Now in 2002, the FCC formally ruled that cable modems were not common carriage, and not "cable service" (basically broadcast TV channels). They held it to be "information service", the TA-1996 term that is almost but not quite synonymous with "enhanced service". This was an affirmation, not a change, in policy. But it overruled the City of Portland and others who had tried to force open access rules on cable.
A Santa Monica ISP, Brand X, pressed this in court, eventually leading to a Supreme Court ruling that immortalized its name. The Brand X ruling (a rare one written by Thomas) affirmed the doctrine of "Chevron Deference", by which a regulatory agency like the FCC is not to be overturned by a court if the court thinks it didn't make the best decision. Rather, the court defers to the agency if the decision was plausibly legal, if the law is ambiguous. Trust me on this: TA96 is an incredibly ambiguous law! (The Brand X ruling even said so.) So the FCC did not have to open cable to competitors, and it didn't have to treat cable the same was as cable, but it could.
So in August of 2005, the FCC revoked Computer II. They issued an order that flatly misstated the Brand X ruling. The FCC said that the Supreme Court had ordered them to treat cable and DSL the same way. So rather than open up cable as the ISP had asked, they were closing DSL the way that the Bells had asked.
Preacher: Lord, won't you please make this one hand like the other!
[pregnant pause]
Parishioner: Uh, Wrong hand!
[from Burns & Shriver]
Almost immediately, the consequences of that decision were noted. Under Computer II, there had been an unlimited supply of ISPs. The Bells' ISPs and the cable ISPs were both subject to competition from new entrants, who could at least pay the Bell to use their raw DSL. But the new rule was that the entire wire, the raw DSL too, was to be treated as "Title I" information service, meaning not regulated common carriage. No more ISPs unless the Bell chose to let them on. So the Bell now had control over the content of the wire, as the cable companies already had.

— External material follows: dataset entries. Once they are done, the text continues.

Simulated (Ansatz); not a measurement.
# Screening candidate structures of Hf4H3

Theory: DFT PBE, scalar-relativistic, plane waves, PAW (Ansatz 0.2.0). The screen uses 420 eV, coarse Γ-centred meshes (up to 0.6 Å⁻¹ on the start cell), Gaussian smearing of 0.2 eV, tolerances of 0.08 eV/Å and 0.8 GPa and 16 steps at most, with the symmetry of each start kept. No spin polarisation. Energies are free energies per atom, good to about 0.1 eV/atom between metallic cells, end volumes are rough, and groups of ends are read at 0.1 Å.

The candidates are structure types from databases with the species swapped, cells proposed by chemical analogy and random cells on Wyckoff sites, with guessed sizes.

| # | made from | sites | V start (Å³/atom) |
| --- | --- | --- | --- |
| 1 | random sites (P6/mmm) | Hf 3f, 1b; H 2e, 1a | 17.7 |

The FCC tried a charade to cover their heinies. In his last major ruling before retiring, Powell concocted his "four principles". These purported to regulate how ISPs themselves acted. Not strict neutrality (which for technical reasons is a recipe for absolute failure), but a vague set of guidelines not backed by the legalities of formal rulemaking. Now it's pretty clear from the legal point of view that the FCC has to follow the Administrative Procedures Act in order to make rules, so these principles could not be binding, but the FCC pretended otherwise.
A couple of years later, Comcast had a problem. A few customers were running BitTorrent file servers, uploading vast amounts of material at all hours of the day and night. Retail ISP service is as cheap as it is because, frankly, the ISP doesn't expect you to use it so much. And the usual Terms of Service explicitly forbid running file and web servers at home. But rather than strictly enforce the rule, Comcast got too clever. They installed a system that monitored for the fingerprint of a Torrent server, and, if it seemed to be running unattended (that is, uploads without downloads) for a while, they jammed some of the connections with TCP Resets. The torrents eventually completed but in many cases the torrent client would find the file elsewhere first, relieving Comcast of the load.
Bear in mind that cable networks, unlike DSL or fiber, are very short of upstream capability. The system is highly asymmetric, because all upstream (including phones and Internet) has to fit into the spectrum 20-42 MHz, while downstream and TV channels share 54 MHz on up to 750 or 860 or even higher MHz. So they really don't want file servers at home.
Now the Comcast hack was subtle. It did not stop torrenting, and it ran for months before some hacker figured out what was going on. But when they did, the "network neutrality" crowd had their test case, a Big Corporation who was obviously trying to block torrents because they might just be movies or something that Comcast was selling. (Unlikely, but if you aren't inside the industry, the paranoia sounds plausible. Remember, upstream capacity on cable is precious.)
So the FCC issued an Order to Comcast to stop. Comcast did in fact redo their system, and now it blocks all applications equally in times of congestion, so torrent servers work better while games and VoIP work a bit worse. But Comcast decided to fight on principle. They appealed, and that is what the DC Circuit just decided in early April.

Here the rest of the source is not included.